I find myself alone today, which is not surprising, since I am alone most days. But what I found this morning, which was unexpected and new, is a newly functioning capacity for positive thinking, for ACTUALLY believing myself when I say things will get better.
Loneliness is never a lack of people. There are people all around us. In my own case, I push people away often, in irritability and mistrust. Even though my adult experience has been fine, primitive parts of me continue to enact survival scripts from my early childhood. I try to catch myself, to pattern interrupt, and sometimes succeed, but it is like facing a steady and strong wind.
So I do my practice, and recently I have been allowing up the most painful feelings I have ever known. And what I am finding is that when they are allowed to speak, to expand as much as they want to, they diminish, and I find myself slightly more present to my own experience, and this, over time, will make me more present to others, and them, in turn, more present to me. I have to be there, after all, for them to notice and care about me, or at least for me to be able to accept what they offer.

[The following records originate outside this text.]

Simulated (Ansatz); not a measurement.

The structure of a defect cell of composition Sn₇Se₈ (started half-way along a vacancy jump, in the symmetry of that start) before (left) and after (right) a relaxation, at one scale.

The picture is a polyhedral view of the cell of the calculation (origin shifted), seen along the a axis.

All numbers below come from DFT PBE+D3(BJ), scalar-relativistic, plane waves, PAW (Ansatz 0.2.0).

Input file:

And it occurred to me that this skill–that of being present to experience, of enjoying life, of enjoying the company of others who are in turn attracted to my own lust for and embrace of life–is a skill which can be gradually improved across a lifetime.
What I am wrestling with in my Kum Nye practice is the tacit truth that what matters most is who you ARE, not what you can do, or what you have done. Being–how you interact with the world through your senses and what underlies the senses–can be improved; or, perhaps, awareness of what was already there can be improved. The two amount to the same practically.
It is an odd fact of Socialism is that it takes the same economic logic of Marx’s version of “Capitalism” and makes them worse. People have concrete and very specific values. Life is about material comfort and progress, with nothing said about the more subtle aspects of life which make it genuinely worthwhile.
Socialism, if I might put it clearly and bluntly, has no means of placing high value on old people. Their economic use is gone, and they are now net burdens on a system which simultaneously insists everyone must be within it, and also insists that it can decide which lives matter. There is nothing moral or beautiful about this. It takes the bottom line of Capitalism–which only there applies to business profit/loss statements–and applies it generally as a morality based upon naked utility. Hence Shaw’s poison–but humane–gas. Hence some senior Japanese some years ago wishing out loud that old people would just get on with the business of dying.
This vision is anti-Humanist. It sees no inherent worth in ANY human life. It takes the logic of valuing people according to their economic productivity to the final possible extent, that of making of men machines in a massive assembly line, and denying them all other dignities and possibilities, something which cannot be said of what is called “Capitalism”.
What is the point of life? What is the VALUE of life, and how, philosophically, do we even begin to answer this question?
Economics only speaks in principle to how to get more stuff produced and distributed. The most efficient, the best, economic system ever developed is free markets, free trade, enforceable contract law, and enforceable property rights.
Socialism, as I keep saying, is not an economic system at all. It is a poorly constructed, utterly imbecilic system of MORALITY. But because within its value system only material things matter, and since economics is historically what deals with things, it finds itself obsessed with HOW goods are produced and distributed, with the only real things in life being those which can be counted and weighed.
I am feeling a bit sad, and abstraction of course is how I deal with these things sometimes. I would not change what I wrote if I were happy, but it’s quite possible I might not have written it at all.
But I also feel cautiously optimistic, genuinely. I am feeling the capacity to generate and maintain for increasing lengths of time positive feelings. I do feel this will be a good day. It is beautiful weather, and I will go for a long walk after doing my Kum Nye practice, and possibly smoking a cigar and reading for a couple hours.
Here is the thing: I cannot directly affect world events. I cannot even affect the emotions of people close to me, at least directly. How could I, when they themselves can’t control them ? Most of what you see in the world is utterly beyond your control. It will happen or not happen according to many factors, many of which cannot be foreseen by the actors themselves.
But connecting ones happiness and sense of well being to a massive world like this is a surefire recipe for unhappiness. Something will always be wrong somewhere. And being overwhelmed takes away what power we DO have. There are many occasions to make small impacts here and there, and the Big Picture in many respects is an Emergent Property of countless small acts.
It is undoubtedly more useful to make oneself an excellent meal than to worry about anything.
I requoted Corrie Ten Boom somewhere, but I don’t think here: “Worry does not empty tomorrow of its sorrows. It empties today of its strengths.”